Getting unstuck

There is a shipping vessel stuck at Suez Canal right now. And there awaits hundreds of container vessels, ships awaiting to get through the canal – on both sides. This canal was built in 1869 precisely to prevent ships having to sail down to the Cape of Good Hope, allowing the maritime journey between Europe and Asia to cut by almost half. And of course, it became a very dominant and signficant part of the global shipping route.

There are well trodden paths and shortcuts that we can use when thinking about our lives and careers but every now and then, a disruption occurs, and the landscape changes. It might mean we have to wait, or we can take that long circuitous path people used to take.

Unless you think you’re a piece of good that finds its meaning only in reaching the destination, as a person, the actual journey might help you figure out who you are, what you’re here for, and what you should be doing, a bit better than just trying to go down the paths and shoutcuts everyone is shouting at you about.

When we are wrong

In school we are taught a lot what to do; and we are told what good awaits us when we are right (which is about doing what the system wants). On the contrary, they don’t really tell you what happens when we are wrong. It’s the “or else…” kind of subtle threat. And that’s because we want to keep the students, the kids thumbed down, we fear the demolition of the power hierarchy in place. Or maybe it’s just pride, the pride our system teach us to have.

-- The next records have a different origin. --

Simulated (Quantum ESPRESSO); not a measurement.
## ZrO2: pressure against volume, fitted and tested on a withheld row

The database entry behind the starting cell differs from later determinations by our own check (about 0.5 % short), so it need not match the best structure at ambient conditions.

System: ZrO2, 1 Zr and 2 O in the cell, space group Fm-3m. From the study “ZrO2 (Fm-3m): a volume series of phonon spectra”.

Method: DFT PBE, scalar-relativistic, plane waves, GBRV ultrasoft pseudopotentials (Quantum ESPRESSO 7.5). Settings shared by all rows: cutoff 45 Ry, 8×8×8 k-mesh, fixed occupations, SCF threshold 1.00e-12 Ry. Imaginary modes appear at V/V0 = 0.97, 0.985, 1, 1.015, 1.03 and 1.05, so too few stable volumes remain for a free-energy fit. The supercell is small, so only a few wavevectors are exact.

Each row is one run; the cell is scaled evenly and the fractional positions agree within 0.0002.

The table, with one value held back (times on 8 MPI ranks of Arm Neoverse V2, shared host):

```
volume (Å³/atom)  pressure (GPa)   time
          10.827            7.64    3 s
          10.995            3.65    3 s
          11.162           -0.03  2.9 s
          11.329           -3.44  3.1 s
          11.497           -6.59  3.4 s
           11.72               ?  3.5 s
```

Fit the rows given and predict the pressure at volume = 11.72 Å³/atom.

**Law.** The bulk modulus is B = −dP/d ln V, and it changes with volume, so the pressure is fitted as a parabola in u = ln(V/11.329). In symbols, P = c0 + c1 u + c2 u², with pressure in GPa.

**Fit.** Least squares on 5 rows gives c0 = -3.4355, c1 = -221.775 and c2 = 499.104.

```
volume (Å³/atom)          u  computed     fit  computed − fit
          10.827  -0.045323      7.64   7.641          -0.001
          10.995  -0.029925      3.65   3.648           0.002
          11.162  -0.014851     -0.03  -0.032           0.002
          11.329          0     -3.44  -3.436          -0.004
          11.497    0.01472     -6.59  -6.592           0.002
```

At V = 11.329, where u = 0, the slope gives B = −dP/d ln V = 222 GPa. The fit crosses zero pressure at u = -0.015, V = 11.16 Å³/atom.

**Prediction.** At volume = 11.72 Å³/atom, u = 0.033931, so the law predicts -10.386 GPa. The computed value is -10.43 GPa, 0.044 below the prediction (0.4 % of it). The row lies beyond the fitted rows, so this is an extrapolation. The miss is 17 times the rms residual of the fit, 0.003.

What if we allow ourselves, and encourage everyone to ask “or else what?” And to really clarify what happens when we are wrong? Because there is value to it. It is easier to know what to study to get better in the next test when you go over what you did wrong in the previous one (assuming the tests are cumulative in the content they cover); it is better to know the consequences or worst case scenario before you embark on a mission. You can invest with more conviction if you know what is the residual value of a business when the venture fails.

So much of our lives actually depends on us surviving through times when we are wrong but we’re never quite taught to think that way. We are taught to daydream about being right and then we are penalised by our inability to take the right risks and make the right mistakes.

Nature or Nurture

In the bible, Jesus talks about the parable of the sower and shared about seeds falling on different ground (Mark 4, Matthew 13 and Luke 8) and that gives different outcomes. The focus was on the grounds; the seed was the same across all of the grounds. But when the ground was different, it affected the growth and the development of the seed.

Yet it was what is latent in the seed that allowed that interaction with the ground to produce plants that bore fruits. And you know, all that crazy back-and-forth about nature or nurture is a false dichotomy at the end of the day. It takes nurture to bring out what is nature; and it takes latent potential to allow nurturing to do its work. What we need to do however, is to suspend judgement and not to allow tangible measures to overwhelm our sense of perception. We are better than that; teachers can see potential of students beyond just looking at their grades or getting them to take a test. But yet we prefer to fall back on the numbers.

In a society like Singapore where humans are the most important and valuable asset (read: not resource) that we have in our city state, we ought to start valuing people (not by their salary) and treating them as humans. We need to stop trying to measure potential and assume those potential will run its course to manifest in reality. Instead, we ought to be helping everyone grow to their potential without assuming what those potentials are. When we start believing in people, as opposed to mechanical systems; when we start empowering people to treat others as humans, to interact organically, we’ll place ourselves on a new growth trajectory.

Back to Normal

Normalcy is overhyped. Wishing things were going ‘back to normal’ is basically hoping to return to comfort zone. But we all know if that really happens it means we declined or stagnated, it means the point of the changes were not really taken in, growth was forgone in search for comfort.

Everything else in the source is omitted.